Knock knock. (Who’s there?)
Grim Reaper. (Grim Reaper who?)
The Grim Reaper who’s going to put you out of business, that’s who.
Not very funny, we know. Going digital is a serious business. Because there’s major risk and barriers to digital business adoption.
But it’s absolutely essential that you overcome them. So that Grim Reaper doesn’t come knocking.
What is digital business adoption?
First there was e-business. Firm of business analysts, Gartner, believes you’re in e-business if you “use technology to optimize channels by automating business operations” and use the web “to sell and drive efficiencies.”
Then there came d-business. You’re a digital or d-business if you, “build new business models by extending potential customers from people to things.”
For example, you promote your ultra marathon sneakers to wearable fitness devices that are tracking runs of more than 5 miles.
However, for the purposes of this article, we consider digital business adoption to mean when the digital transformation of your business is established. (Due to the nature of the digital world, your digital transformation may never be complete!)
Common barriers to digital business adoption
Gartner have identified common risk and barriers to digital business adoption.
1. Change-resistant culture
“Culture is organizational ‘dark matter’ — you can’t see it, but its effects are obvious.” Marcus Blosch, Gartner research vice president
Frequently, there is resistance to change embedded within organizational culture.
“The challenge,” says Blosch, “is that many organizations have developed a culture of hierarchy and clear boundaries between areas of responsibilities.
“Digital innovation requires the opposite: collaborative cross-functional and self-directed teams that are not afraid of uncertain outcomes.”
2. Limited collaboration
In the early stages of digital business adoption, there tends to be a lack of willingness to share and collaborate.
“Issues of ownership and control of processes, information and systems make people reluctant to share their knowledge.
“Digital innovation with its collaborative cross-functional teams is often very different from what employees are used to with regards to functions and hierarchies.” Gartner
3. Not ready
Oftentimes, the business just doesn’t have the skills or resources to make the transformation happen.
“CIOs should address the digital readiness of the organization to get an understanding of both business and IT readiness,” says Blosch.

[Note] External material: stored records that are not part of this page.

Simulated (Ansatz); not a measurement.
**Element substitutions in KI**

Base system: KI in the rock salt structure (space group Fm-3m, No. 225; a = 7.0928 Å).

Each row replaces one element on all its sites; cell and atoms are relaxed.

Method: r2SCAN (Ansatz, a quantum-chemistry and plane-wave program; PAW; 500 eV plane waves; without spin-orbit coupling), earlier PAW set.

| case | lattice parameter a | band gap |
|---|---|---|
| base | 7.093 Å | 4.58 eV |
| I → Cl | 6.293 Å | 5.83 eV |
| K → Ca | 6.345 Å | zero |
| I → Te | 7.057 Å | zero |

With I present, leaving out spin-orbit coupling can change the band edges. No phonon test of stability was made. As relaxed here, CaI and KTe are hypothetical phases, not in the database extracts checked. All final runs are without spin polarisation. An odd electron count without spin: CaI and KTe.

“Then, focus on the early adopters with the willingness and openness to change and leverage digital. But keep in mind that digital may just not be relevant to certain parts of the organization.”
4. Talent gaps
This is a huge barrier for organizations. It comes about because most organizations follow a traditional structure — organized by function such as IT, sales, and supply chain.
Change is usually slow in these kind of environments.
“Digital innovation requires an organization to adopt a different approach. People, processes and technology blend to create new business models and services.
“Employees need new skills focused on innovation, change and creativity along with the new technologies themselves, such as artificial intelligence (AI) and the Internet of Things (IoT).” Gartner
5. Outdated practices
Even if the above issue is resolved, a barrier can be that the organizational processes are too traditional.
“Highly structured and slow traditional processes don’t work for digital. There are no tried and tested models to implement, but every organization has to find the practices that suits it best.” Gartner
6. It’s not easy
The most obvious barrier to digital business adoption is that it can be expensive and technically challenging. Sometimes, it’s just too hard.
“Over the long term, enterprises should build the organizational capabilities that make change simpler and faster.
“To do that, they should develop a platform-based strategy that supports continuous change and design principles and then innovate on top of that platform, allowing new services to draw from the platform and its core services.” Gartner
The best way to do this is to use a Digital Adoption Platform. It accelerates, simplifies, and enhances the adoption of digital into the business.
Businesses most at risk of poor digital adoption
Insurance sector
According to a report, digital uptake in the insurance sector varies greatly according to geography. Agencies in North America versus agencies in UK and Ireland were found to have different digital priorities.
“In the US and Canada, almost 100% of agencies have adopted management systems as the core of their business operations. In UK and Ireland, however, brokers haven’t adopted management systems as widely, with just under 70% adopting it.” Insurance Business magazine
Construction industry
In Australia, the adoption of digital by the construction industry is lagging behind other industries.
“It is assumed that slow adoption rate does not reflect the maturity of the technology but is due to adoption barriers peculiar to the nature of construction.” Guillermo Aranda-Mena, RMIT University
Banking and finance
No surprises here. The banks were given until 2020 by McKinsey to get their digital transformation sorted — or risk extinction.
“The urgency of acting is acute. Banks have three to five years at most to become digitally proficient.” McKinsey
So if you operate in any of the above spaces, it’s imperative you assess the risk and barriers to digital business adoption within your enterprise.
You must act fast to get on the front foot with your digital transformation to remain competitive.